Extending loving kindness toward ourselves, people we love, or people who hurt us is essentially having compassion for ourselves and others.
It is not usually difficult to conceptualize the benefit of exhibiting loving kindness towards ourselves. While many may still regularly practice negative self-judgments and self-criticism, most recognize that loving-kindness toward ourselves is a desired outcome on the path to healing.
Things get difficult when we are asked to extend loving kindness toward others — especially someone who hurt us. This is a difficult bridge to cross.
Some elements of this practice would be to let go of seeking revenge and to let go of anger.
It does not mean that you invite this person back into your life and act as if nothing happened.
It does mean that you turn your attention back to your current life and your future goals. Your energy is directed toward where you are and where you are going. Your attention is not focused on the past where you continually play out the poor behavior of the other person and re-live the trauma.
People do not flourish when they take a “victim stance” and continually blame the other person for the hurt and pain they caused. Fantasizing on ways for the other person to “pay” for what they did prevents people from living their own life.

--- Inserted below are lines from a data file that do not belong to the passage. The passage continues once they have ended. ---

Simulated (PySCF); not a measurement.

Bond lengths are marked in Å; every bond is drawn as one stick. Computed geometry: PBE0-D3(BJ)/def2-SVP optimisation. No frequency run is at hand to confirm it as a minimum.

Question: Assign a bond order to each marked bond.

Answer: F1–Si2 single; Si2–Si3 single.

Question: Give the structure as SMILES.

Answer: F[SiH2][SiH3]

It may not be possible for you to wish love and happiness for the other person, but perhaps you can develop an understanding of why they behaved the way they did and develop some empathy for their situation. Perhaps you can find a middle path where your thoughts toward the other person are neutral — you do not wish them good will, but neither do you wish them pain and suffering.
In the end, turn your focus toward living your own life and be the best version of yourself that you can be.